Deadly Suicide Bombing at Damascus Police Club

BEIRUT (Reuters) —
In this photo released by the Syrian official news agency SANA, soldiers and plainclothes policemen gather at the scene of an explosion that killed tens of people and wounded others in the Syrian capital of Damascus on Tuesday Feb. 9, 2016. The Islamic State group claimed responsibility for the suicide attack, that caused wide material damage to buildings and cars in the area. IS vowed to carry out more attacks in the future. (SANA via AP)
In this photo, soldiers and plainclothes policemen gather at the scene of an explosion that killed dozens of people and wounded others in the Syrian capital of Damascus on Tuesday. (SANA Syrian Arab News Agency via AP)

A suicide car bomber blew himself up near a police officers’ club in a residential district of Damascus on Tuesday, killing several people, Syria’s interior ministry said, and Islamic State (IS) terrorists claimed responsibility.

The ministry said that a number of people were also wounded in the blast, which took place in Masaken Barza, a middle class district where several major government buildings are located.

The Syrian Observatory for Human Rights, which tracks violence in Syria’s civil war, reported that eight police officers were killed in the blast and at least 20 wounded after a vehicle was detonated in a parking lot of the club.

In a statement carried by social media, IS named the bomber as Abu Abdul Rahman al Shami and said he had turned his enemies’ “tranquility into horror” to avenge what it called the suffering of their fellow Sunni Muslims.

IS put the death toll at 20 with at least 40 injuries.

An interior ministry statement said security forces prevented the suicide bomber from entering the heavily-patrolled complex and that the blast occurred at its gates.

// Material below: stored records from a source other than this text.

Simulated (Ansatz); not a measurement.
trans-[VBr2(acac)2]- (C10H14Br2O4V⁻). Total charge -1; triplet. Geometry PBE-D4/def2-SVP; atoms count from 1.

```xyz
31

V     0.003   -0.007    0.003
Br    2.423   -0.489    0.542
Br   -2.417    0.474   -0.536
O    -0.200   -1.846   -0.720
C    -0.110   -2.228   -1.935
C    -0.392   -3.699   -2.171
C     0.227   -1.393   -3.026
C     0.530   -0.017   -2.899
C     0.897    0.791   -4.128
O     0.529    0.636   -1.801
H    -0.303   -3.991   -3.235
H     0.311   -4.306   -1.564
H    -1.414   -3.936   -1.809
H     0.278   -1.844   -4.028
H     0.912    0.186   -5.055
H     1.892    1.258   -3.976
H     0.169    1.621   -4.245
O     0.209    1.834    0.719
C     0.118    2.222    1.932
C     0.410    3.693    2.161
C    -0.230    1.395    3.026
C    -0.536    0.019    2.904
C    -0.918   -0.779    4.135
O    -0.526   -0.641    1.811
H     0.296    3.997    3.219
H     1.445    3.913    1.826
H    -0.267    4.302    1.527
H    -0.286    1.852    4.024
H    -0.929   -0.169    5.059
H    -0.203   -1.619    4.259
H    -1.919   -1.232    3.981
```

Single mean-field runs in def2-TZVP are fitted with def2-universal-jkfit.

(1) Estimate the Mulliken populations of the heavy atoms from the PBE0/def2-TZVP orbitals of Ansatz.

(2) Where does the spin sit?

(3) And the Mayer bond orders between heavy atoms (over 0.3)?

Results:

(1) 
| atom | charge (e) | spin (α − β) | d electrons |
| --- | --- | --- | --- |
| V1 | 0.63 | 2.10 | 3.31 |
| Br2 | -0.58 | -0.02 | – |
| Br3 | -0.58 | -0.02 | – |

The last major blast in the Syrian capital occurred on Jan. 31 in a Damascus district where Syria’s foremost Shiite site is located. That blast killed over 70 people including at least 25 Shiiite militiamen, and was also claimed by IS.

Although suicide bombings in the heart of the Syrian capital have generally subsided over the past two years, terrorists frequently fire mortars into Damascus from rebel-held eastern suburbs.